What are the politics of dams in India today?

Dam-building is seen as a money minting business in India. The politics is multilayered. Take the example of Arunachal Pradesh.  In the absence of a water sharing treaty or water management protocol with China, India wanted to establish its first-user rights before China, which is also trying to dam the rivers. 

This was initially seen as strategic diplomacy, but it perhaps doesn’t have a long-term solution. In Sino-Indian relations, water has become an issue, but it seems that both India and China want to shy away. In the national and regional levels, we have seen that damming of a river in one state often has serious consequences on the neighbouring state. You have the UPA in power in the Centre and the Congress in Arunachal Pradesh and Assam, but we often find the governments at loggerheads on the big dam issue with the Center caught in the middle. 

Policies like taking money upfront by state governments even before the dam proposals get the necessary clearances clearly show that the government’s main agenda is to accumulate money. A lot has been said on the coal scam. But if we accumulate and estimate the loss to the country in various scattered big dam scams, it will be perhaps be as big as the Coalgate scam.

Is hydel power less taxing on the environment than other forms of conventional energy?

I wouldn’t exactly put it that way. Hydel power, if seen from a sustainable livelihood perspective, is way more feasible that trying to build big dams of over 600 MW in size. Small hydro and mini hydro projects are certainly less taxing on the environment. A simple run-of the river project can help generate a good amount of electricity. For instance, to sustain a less populated place like Tawang in Arunachal Pradesh, as little as 5 MW electricity is enough, but people are trying to generate a lot more power by building at least 15 mini and big dams to generate power for elsewhere. 

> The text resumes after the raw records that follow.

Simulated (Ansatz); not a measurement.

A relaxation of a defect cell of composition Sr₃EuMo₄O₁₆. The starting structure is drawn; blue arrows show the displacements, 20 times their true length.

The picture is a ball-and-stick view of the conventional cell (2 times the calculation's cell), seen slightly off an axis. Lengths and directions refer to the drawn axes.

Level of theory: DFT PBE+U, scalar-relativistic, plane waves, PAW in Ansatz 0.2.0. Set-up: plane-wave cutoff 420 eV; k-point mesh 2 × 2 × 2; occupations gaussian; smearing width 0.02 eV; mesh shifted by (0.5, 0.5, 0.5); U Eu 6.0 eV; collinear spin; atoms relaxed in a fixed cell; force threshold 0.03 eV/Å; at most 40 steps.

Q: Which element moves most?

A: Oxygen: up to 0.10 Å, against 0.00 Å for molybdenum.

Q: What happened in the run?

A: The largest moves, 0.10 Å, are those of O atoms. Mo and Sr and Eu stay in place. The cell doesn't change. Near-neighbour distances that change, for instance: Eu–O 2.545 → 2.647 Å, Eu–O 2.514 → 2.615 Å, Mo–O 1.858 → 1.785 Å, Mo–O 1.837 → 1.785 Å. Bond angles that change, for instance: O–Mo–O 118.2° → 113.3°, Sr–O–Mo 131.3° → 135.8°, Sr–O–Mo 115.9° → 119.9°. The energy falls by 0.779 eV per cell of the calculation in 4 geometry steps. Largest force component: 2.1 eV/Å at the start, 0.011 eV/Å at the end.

But, with an increasing energy need for industrial and domestic consumption, there is a demand for hydel power. Wouldn’t your ideas impede development?

I am not against growth and development. But what I feel is our country is yet to arrive at a balance between growth and natural resources. It is important that we define development the right way. If we build dams to generate a certain amount of power and fell a lot of trees, then I guess we lose more than we gain. 

We lose forest cover and biodiversity that depends on the forest and indigenous people also lose their livelihood. The biggest concern is that, until even about a year ago, the government felt no need to do a complete impact (cumulative impact) assessment on dam sites. This includes a study on the detailed impact on downstream areas, forests, biodiversity, impact on climate change, etc. But, now, the telling effect of the lack of a cumulative impact study is being seen in many places. 

Though the Environment Impact Assessment (EIA) committee has said that in future they would conduct a cumulative impact assessment before erecting a new dam, they were completely blank on what needs to be done in those sites where clearance has already been given without such a study.

Why is regulation of dams and hydel power projects required?

Regulations are needed to make sure that the number of dams coming up doesn’t lead to a detrimental effect on other resources like biodiversity, wildlife, even humans. Many vital aspects of dam-building are still unclear in our country and also across the globe. For instance, there are no studies on the impact of changing climate on dams (that leads to phenomenon like the cloud burst in Uttarakhand). 

I have spoken to many researchers, including from the IITs and other premiere environment research bodies, but none of them could say how cloud burst can have an impact on dams. But how much a cloud burst can affect a dam is well documented in one of the world’s most terrible disasters of dam collapse in China — the Banqiao Dam collapse due to a cloud burst where 60 dams collapsed in the same stream and killed over a lakh people. A cloudburst led to a rainfall of more than one year in a single day. Dam spillways proved insufficient and collapsed. 

What is worse, there are no clear studies on the impact of earthquakes on dams. This is highly risky since many researchers have time and again warned of a possible collapse of dam structures in earthquake-prone zones like Northeast India. Building a dam without an assessment of these risks could have devastating consequences. Regulations are a must to assess the cumulative feasibility of a place. 

What has the practice in India been of handing out projects involving dams across rivers? Have many such dams been responsible for triggering off large and low-scale disasters?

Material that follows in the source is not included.